The word “divestment” is nowhere to be found in the nearly 200 pages of the papal encyclical released Thursday, but by addressing the threat of climate change in such a forceful way, Pope Francis is likely to add momentum to the movement by big institutions to sell holdings tied to fossil-fuel stocks.
“For activists who have been laboring for decades to elicit a courageous response from the world’s governments and leading institutions, the pope’s statement is a godsend,” said Bob Massie, a longtime environmental activist and proponent of divestment who is also an Episcopal priest.
The divestment effort first emerged at universities in 2012. Many religious institutions, including the Church of England and the United Church of Christ, have announced divestment plans, as have a number of religious educational institutions, including Union Theological Seminary in New York.
Others are likely to follow, said Richard W. Miller, an associate professor of theology at Creighton University, a Jesuit school in Omaha. “Regardless of whether he says ‘divestment,’ I think it puts enormous pressure on Catholic universities,” Professor Miller said. “I think it puts pressure on all universities.”

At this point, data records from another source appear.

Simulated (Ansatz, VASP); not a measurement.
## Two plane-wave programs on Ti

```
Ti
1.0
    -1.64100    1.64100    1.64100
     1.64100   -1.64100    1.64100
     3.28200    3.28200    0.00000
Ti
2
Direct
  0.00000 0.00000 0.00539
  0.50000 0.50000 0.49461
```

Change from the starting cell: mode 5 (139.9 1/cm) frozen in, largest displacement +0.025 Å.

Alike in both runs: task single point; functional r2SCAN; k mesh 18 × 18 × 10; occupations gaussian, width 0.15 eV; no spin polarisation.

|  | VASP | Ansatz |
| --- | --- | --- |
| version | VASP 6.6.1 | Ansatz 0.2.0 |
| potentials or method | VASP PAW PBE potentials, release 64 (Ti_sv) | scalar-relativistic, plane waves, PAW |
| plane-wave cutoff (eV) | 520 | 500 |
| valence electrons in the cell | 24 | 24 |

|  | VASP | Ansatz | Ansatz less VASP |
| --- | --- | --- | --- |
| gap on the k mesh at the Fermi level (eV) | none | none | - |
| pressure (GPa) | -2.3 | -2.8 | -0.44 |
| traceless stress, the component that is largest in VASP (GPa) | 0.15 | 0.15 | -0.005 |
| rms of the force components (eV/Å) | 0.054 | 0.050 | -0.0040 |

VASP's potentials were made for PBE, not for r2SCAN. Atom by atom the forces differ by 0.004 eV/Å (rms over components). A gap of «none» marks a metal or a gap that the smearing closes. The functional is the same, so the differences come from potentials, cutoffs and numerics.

The United Church of Christ announced its resolution to begin divestment of church funds and pension money two years ago, becoming the first major religious body in the United States to vote for divestment. (“It’s not a competition,” said the Rev. Jim Antal, the conference minister of the Massachusetts Conference of the United Church of Christ and an environmental leader in the denomination.)
The encyclical casts climate change as an issue that not only is scientifically important but also has moral and spiritual implications. It also ties the issue to others, such as caring for the poor, who are expected to bear the brunt of more extreme weather and rising sea levels. Depicting climate change as a moral issue resonates deeply with many climate activists.
Union Theological Seminary officials see divestment of its $108 million endowment from stocks linked to fossil fuels as a moral act more than a political or economic one, said the Rev. Serene Jones, the seminary’s president. “We don’t think that divesting our little endowment is going to change what the oil companies do,” she said. “We did it because it was the right thing to do.”
Karenna Gore, director of the seminary’s new Center for Earth Ethics, said the moral approach could help people understand that even if actions like divestment do not have a profound effect on the fortunes of fossil-fuel companies, “it makes it a matter of personal integrity and institutional integrity.”
“We don’t say, ‘Don’t recycle a can because it makes no difference,’ ” she said.
Mr. Antal, who said he was inspired by the work of the climate activist Bill McKibben and his group 350.org, said his early efforts had been arduous.
He said he had spent 200 hours negotiating with the director of United Church Funds and the church’s pension board, which initially opposed the resolution calling for divestment. And when it was done, he recalled, he came under attack from the columnist and Yale Law School professor Stephen L. Carter, who accused the church of hypocrisy, writing, “Once we get supply and demand straight, the coal miner is a lot less ‘responsible’ for greenhouse gases than the suburban family that crowds into the S.U.V. to attend Sunday services.”
In an interview, Mr. Antal acknowledged that he and others advocating changes in energy production were still using fossil fuels. “Here I am sitting in an airport,” he noted.
But the goal, he said, was to work for the kinds of changes that will limit global warming and head off its worst effects.
In a written response to Professor Carter, Mr. Antal said that the denomination’s churches did call for changing personal habits of consumption and had “long known that when engaging in social critique, the first place to look is at our own complicity.”
He and his colleagues, he said, “are doing everything we can to leverage the release of the encyclical.”
Tomás Insua, a graduate student at Harvard who is involved with the Global Catholic Climate Movement, a coalition of nearly 100 Catholic organizations, said he expected a wave of divestment demands. In the future, he said, “it will be very hard for Catholic universities to counter divestment asks quoting the encyclical.”
William Patenaude, who has written the blog Catholic Ecology since 2004, said that whether or not institutions changed their policies or divested, the encyclical would have an effect by “inspiring people to talk about issues that they may not have felt comfortable talking about.”
The discussion might get “a little hot,” Mr. Patenaude said, and no one knows where that may lead. But, he added, “I’m glad we’re having that conversation.”